10  The Complete Pipeline Code (Python)

This appendix reproduces the full, runnable Python pipeline behind the worked example: the actual source, not a simplified sketch. It is generated directly from the pipeline/ package in the companion repository, so it always matches the code that produced every figure and number in this guide.

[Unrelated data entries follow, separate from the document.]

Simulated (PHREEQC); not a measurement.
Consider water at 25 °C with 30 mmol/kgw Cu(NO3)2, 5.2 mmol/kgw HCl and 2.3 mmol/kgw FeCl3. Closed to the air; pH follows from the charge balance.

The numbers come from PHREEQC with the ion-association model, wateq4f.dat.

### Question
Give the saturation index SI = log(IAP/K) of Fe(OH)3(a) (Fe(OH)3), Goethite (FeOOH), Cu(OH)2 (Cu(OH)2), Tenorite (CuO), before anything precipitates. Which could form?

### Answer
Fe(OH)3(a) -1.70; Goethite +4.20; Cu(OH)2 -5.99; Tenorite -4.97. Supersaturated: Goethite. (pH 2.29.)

The pipeline is built on the sdc-redistribute package and runs end to end with a single command:

uv run python -m pipeline.run

The modules below appear in execution order. Figure generation (pipeline/style.py, pipeline/maps.py, pipeline/figures.py) lives in the same repository and is omitted here to keep the focus on the data method.

10.1 Configuration

Central settings: the Arlington FIPS codes, the ACS count variables (aggregate income and households), and the dataset paths every other module reads.

pipeline/config.py

"""Central configuration: geographies, CRS, source identifiers, paths."""
from pathlib import Path

from dotenv import load_dotenv

# Load secrets (e.g. CENSUS_API_KEY) from a local .env if present. The file is
# gitignored; loading it here makes the key available to any pipeline module.
load_dotenv()

# Arlington County, Virginia
STATE_FIPS = "51"
COUNTY_FIPS = "013"
ACS_YEAR = 2021          # 5-year ACS vintage used throughout
OOKLA_YEAR = 2023
OOKLA_QUARTER = 2

# Area weighting is handled inside sdc-redistribute, which reprojects geographic
# inputs to EPSG:3857 before computing intersection areas. At county scale the
# choice of projected CRS is immaterial (<0.3% area-ratio spread vs State Plane),
# so the pipeline does not impose its own projected CRS.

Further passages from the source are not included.